7. You can find joy in simple moments
If you can still find genuine happiness in small things, a good cup of coffee, a sunset, a phone call from an old friend, you've preserved something precious that many people lose to cynicism or depression as they age.
This isn't about forced positivity or denying life's challenges. It's about maintaining the capacity for joy despite having experienced loss, disappointment, and the full weight of human existence.
Every morning at 5:30 AM, before my trail run, I stand outside for a moment in the pre-dawn quiet. That simple ritual fills me with peace. If you still have moments like these, moments where contentment washes over you for no grand reason, you've kept alive a spark that illuminates everything else.
Final thoughts
Reading through this list, how many resonated with you? If you recognized yourself in even half of these points, you're doing something extraordinary. These aren't just nice qualities to have; they're indicators of psychological, social, and cognitive health that many people lose long before reaching your age.
The tragedy is that our youth-obsessed culture rarely celebrates these achievements. We praise young entrepreneurs and athletes while overlooking the everyday heroism of maintaining curiosity, flexibility, and joy through decades of life's challenges.
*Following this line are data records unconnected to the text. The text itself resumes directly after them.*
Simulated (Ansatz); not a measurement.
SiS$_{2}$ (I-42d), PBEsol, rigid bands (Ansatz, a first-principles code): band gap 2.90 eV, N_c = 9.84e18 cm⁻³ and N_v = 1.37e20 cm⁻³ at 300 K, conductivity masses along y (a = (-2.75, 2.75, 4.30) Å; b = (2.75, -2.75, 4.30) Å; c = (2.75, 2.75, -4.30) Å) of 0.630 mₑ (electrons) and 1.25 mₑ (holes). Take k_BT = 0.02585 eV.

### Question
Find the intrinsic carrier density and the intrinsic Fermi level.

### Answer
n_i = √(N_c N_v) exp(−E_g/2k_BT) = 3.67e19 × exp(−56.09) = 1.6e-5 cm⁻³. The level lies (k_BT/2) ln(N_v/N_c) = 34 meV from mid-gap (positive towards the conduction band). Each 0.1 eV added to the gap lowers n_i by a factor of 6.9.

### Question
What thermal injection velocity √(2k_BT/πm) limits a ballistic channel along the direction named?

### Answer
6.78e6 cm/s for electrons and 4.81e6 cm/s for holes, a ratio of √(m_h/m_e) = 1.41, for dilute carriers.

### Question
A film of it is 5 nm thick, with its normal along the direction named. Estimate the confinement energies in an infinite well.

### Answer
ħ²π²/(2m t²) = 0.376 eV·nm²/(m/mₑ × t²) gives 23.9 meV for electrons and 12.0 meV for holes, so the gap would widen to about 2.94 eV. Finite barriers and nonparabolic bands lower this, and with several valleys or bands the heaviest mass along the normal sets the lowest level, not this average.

Your ability to keep learning, growing, connecting, and adapting isn't just personally beneficial. You're modeling for younger generations what aging can look like when approached with intention and grace. You're proving that getting older doesn't have to mean becoming rigid, isolated, or joyless.
So please, recognize your extraordinariness. Not in an arrogant way, but with the quiet confidence of someone who has navigated decades of change while keeping their essential self intact and evolving. That's not just aging well; that's mastery of the human experience.